Marty Brodeur on the cover early this year: I didn’t even finish the issue before Marty was clutching his torn tendon. That was the early warning indicator for me, the beacon that perhaps THN was so out of phase that it could be the anti-news source.

Here’s the latest: December 1 issue, page 8, the bi-weekly “plus/minus” roundup of who’s on the wax and wane on the icy plane — and you could have made serious ground up in your league by shorting the printed word. On the plus side: plaudits for Roberto Luongo, who then began fighting off injury as well. On the minus side: cross-bow shot at Patrik Elias, asking how he turned into “only” a 20-goal scorer post lockout. No sooner did the ink dry on this one than Patrik ran up a 10 game point streak and is bumping up against 20 goals before the halfway point in the season (to be precise: 17 goals in 37 games, putting him tied for 17th in the league). Perhaps they meant “top 20 goal scorer” and not just “20 goal scorer”?

It’s not so much the lack of timeliness in reporting here; it’s the complete lack of journalistic effort. “Do the work,” as critic-owner Mark Cuban would say. Elias missed the first half of the first post-lockout season recovering from a bout with Hepatitis A; last season he played more center than left wing and was involved in enough line combinations that you needed a periodic table of the Sutter elements to figure it out. Hard to score goals when you aren’t sure if you’re play making, checking, shooting or figuring out a new coach and system. If you want to make this section interesting, how about offering some insight into your comments, so perhaps those of us who actually follow the sport (and the players mentioned) can grasp some of the underlying rhyme even if it’s lacking in reason?

If THN wants to pick on someone’s lagging production in front of the net, how about Gomez? THN would no sooner pick on the Rangers and their staff than it would endorse George Parros as a good role model.

1980 Over My Shoulder

Tuesday, November 25th, 2008

I’ve been looking for a bit of writing inspiration lately — blogging has been slow, I haven’t had the energy or creativity to devote to working on the hockey book, and work has been, well, more than a job. Perhaps it was the rainy day today, or perhaps it was the fact that I got the urge to clean up my office (it happens, usually once every 3 or 4 months). About two years ago I managed to find an autographed 1980 Olympic Men’s Hockey Team jersey, with silver autographs of gold medal winners, all save the late Herb Brooks. There was a fairly large set of them released around the 25th anniversary of the Miracle on Ice, and one ended up in my jersey collection. I finally had it framed for my birthday this year (thanks to my mother in law) and it quite simply looks nicer than the motley collection of Devils swag on my “jersey wall.” As much as I like my BC jersey with Gionta’s handwriting, the Jay Pandolfo jersey I won in a raffle, the Patrik Elias jersey with a really funny autograph (before he got serious about signing his name) and a Scott Gomez/Jamie Langenbrunner dueling penmanship sample, they just didn’t “feel” right.
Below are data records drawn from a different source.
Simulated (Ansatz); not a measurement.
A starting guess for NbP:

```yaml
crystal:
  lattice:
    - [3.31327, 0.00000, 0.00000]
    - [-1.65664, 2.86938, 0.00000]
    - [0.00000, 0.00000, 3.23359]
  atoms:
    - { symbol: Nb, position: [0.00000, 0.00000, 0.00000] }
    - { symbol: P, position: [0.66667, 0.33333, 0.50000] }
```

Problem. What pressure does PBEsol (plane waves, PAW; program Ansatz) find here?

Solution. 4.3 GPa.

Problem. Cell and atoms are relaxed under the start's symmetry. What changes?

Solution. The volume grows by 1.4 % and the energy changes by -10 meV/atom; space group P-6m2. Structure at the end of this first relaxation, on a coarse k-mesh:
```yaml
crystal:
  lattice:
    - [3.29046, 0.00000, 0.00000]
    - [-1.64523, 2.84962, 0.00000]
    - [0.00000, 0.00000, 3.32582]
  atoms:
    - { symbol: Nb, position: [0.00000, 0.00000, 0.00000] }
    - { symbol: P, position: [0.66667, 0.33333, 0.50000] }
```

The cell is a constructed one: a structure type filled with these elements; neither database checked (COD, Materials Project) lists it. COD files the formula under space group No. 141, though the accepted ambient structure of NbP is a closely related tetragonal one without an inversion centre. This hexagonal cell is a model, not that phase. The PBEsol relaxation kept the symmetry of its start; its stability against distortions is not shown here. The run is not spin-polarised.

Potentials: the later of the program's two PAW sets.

The Talking Heads’ David Byrne once said that art is something you should rotate, something you should like, not permanently mount on your wall as if it’s part of the building. I think jerseys fit that profile even more tightly than paintings or posters; jerseys each tell a story, have a life or a background, give you a snapshot of time and space. Give or take a few years, the Miracle on Ice marked the first third of my life; becoming a father to a son who would later help me rekindle my passion for hockey marked the second third. There’s a nice symmetry in that, and perhaps the backwards looking perspective will get me motivated to work on the next big forward looking projects.

Sometimes you need to change your focus, and that’s what I did in hanging the 1980 sweater over my left shoulder.

Counting and Accountability

Sunday, November 23rd, 2008

It’s another night of saying “no ken a horas” after watching a 5-0 Devils lead shrink to 5-3. As the Festrunk brothers would say, “I blame myself.” Had to tweet that Elias’ points streak is now five games with the assist on Zubrus’ second goal. An extended two on one that started with Elias falling down (and later admitting to the “D” that he made a mistake, most likely, in a sidebar by the bench). A bit of 4-on-4 as a result of slightly time offset penalties, and then a penalty shot goal? This game is passing strange on the way to heart-wrenching.

Bright spots: Defense looks solid, to the point where Chico and Doc are commenting on it. Jay Leach (up again from Lowell in level, down in geography?) notches NHL point number one, just to add to the counting. The second period is only 3-3 even though the last 3 were scored by the Bolts.

Dim spots: A few minutes of el-stinko hockey made a potential laugher into a game that can go either way. It’s dark - literally - on the ice. Not sure if it’s me or my semi-random, pausing and stuttering MSG broadcast, but the ice surface looks like the players took out half of the lights during warm ups.

With accountability extended to fans, armchair coaches and those of us flipping between the NFL and NHL tonight, I’m going to stop counting altogether.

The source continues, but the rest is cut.